In our post-conference surveys we often ask delegates to tell us what their main objectives were for attending. One of the most common responses is conference networking. Of course delegates attend for educational purposes, but interacting with others who work in the same field, live the same day-to-day challenges, and have similar experiences, is what adds value to this face-to-face interaction.
From experience, I can confirm that if I attend a conference and leave having made no connections, the rating of my overall experience will be lower, even if the educational content was exceptional. And on the other hand, if the educational content was mediocre, but I made some valuable connections, my overall opinion of the conference would still be positive. As an event planner, you want to see your guests connecting with each other as well as engaging in the content or experience that is being presented. Ideally, every delegate would leave saying “I learned so much and met so many great people…”, but sometimes it can be difficult to ensure conference networking actually happens.
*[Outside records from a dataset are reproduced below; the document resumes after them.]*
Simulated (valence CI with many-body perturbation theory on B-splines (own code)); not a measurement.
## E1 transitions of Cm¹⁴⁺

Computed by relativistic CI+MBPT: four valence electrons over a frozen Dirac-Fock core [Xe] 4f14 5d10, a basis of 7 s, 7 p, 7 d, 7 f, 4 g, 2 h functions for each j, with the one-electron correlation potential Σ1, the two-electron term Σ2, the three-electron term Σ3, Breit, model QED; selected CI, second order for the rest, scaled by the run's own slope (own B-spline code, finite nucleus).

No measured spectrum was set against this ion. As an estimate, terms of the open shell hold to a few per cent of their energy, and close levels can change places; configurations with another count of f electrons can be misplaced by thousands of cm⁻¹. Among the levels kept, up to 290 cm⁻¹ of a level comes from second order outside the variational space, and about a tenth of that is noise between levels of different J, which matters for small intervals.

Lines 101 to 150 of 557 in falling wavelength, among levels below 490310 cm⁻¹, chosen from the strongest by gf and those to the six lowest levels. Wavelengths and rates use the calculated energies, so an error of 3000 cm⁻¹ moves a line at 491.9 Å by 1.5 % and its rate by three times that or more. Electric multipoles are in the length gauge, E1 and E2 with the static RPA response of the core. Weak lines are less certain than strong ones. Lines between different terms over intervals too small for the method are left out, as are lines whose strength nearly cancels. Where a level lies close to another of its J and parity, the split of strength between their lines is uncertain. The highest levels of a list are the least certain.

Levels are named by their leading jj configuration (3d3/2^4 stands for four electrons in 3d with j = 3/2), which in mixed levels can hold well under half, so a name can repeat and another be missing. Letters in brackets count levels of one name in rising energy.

Helping to Make Conference Networking Happen
Here are a few suggestions to help you facilitate conference networking and provide an enjoyable experience:
1. Encourage conference networking prior to the conference: If you have the ability and the legal right to share your attendee list, DO IT. Give delegates an opportunity to find out who else will be at the conference and who they might want to network with. If your attendee list is available on a social media platform or interactive webpage, you may also want to give delegates the opportunity to connect with each other in advance via personal messages or social media.
2. Make first time conference attendees feel welcome: Let them know that you are aware that this is their first time and that you are making it one of your objectives to ensure that they meet others and have an enjoyable first experience at your conference. Provide them with information about various events they can choose to attend, what are the best ways to meet people, who will be available on-site to answer their questions, etc. The more comfortable and confident a first-time attendee feels, the more they can focus on conference networking versus figuring out where they should be at what time.
3. Encourage return attendees to network with new people: Create a list of experts, long time volunteers, board members, and other leaders and give them the list of first-time attendees. Remind them that in order to ensure the continued success of the conference, it is crucial that first-time attendees have a good experience. If you identify first time attendees, (for example with ribbons or stickers) this will also make it easier for your return attendees to spot them in a crowd. These regulars need to be reminded to network out of their cliques.
4. Split your delegates into smaller groups: Offer smaller breakout sessions, workshops or discussion group opportunities. Creating small groups will assist your delegates in overcoming the awkwardness that can happen in large plenary sessions.
5. Social Media: Use it. Create event hashtags that can be used during your conference and create discussion groups. This interaction on social media could trigger face to face meetings. To find out more about the importance of face to face meetings, read: How to Create Value for Association Members – Face to Face Networking.
6. Plan Happy Hour events: Some of the best conversations and connections happen in relaxed environments. Invite your delegates to meet in a casual atmosphere after the last session of the day. This creates intimate group settings where they can build relationships. Note that by happy hour, I don’t mean that you have to organize events with alcohol. Any afterhours events will provide quality conference networking opportunities and this can include tours to local attractions, a group run, outing to a local event, etc.
7. Create conference networking space: It can be difficult for your guests to find a spot to sit down and network during the conference if during each break period they are holding a plate and a drink in their hands and have nowhere to sit. If your venue allows it, create a small space with seating, tables, lounge furniture, and Wi-Fi, where delegates can sit to relax. Odds are they will be sitting beside someone they don’t know and a conversation may be struck.
To quote a post from the very popular Event Manager Blog Killing the Cliques and Other Networking Tips for a Successful Annual Meeting “Networking and human interaction are what drive your event’s future attendance so it’s crucial you help build connections”.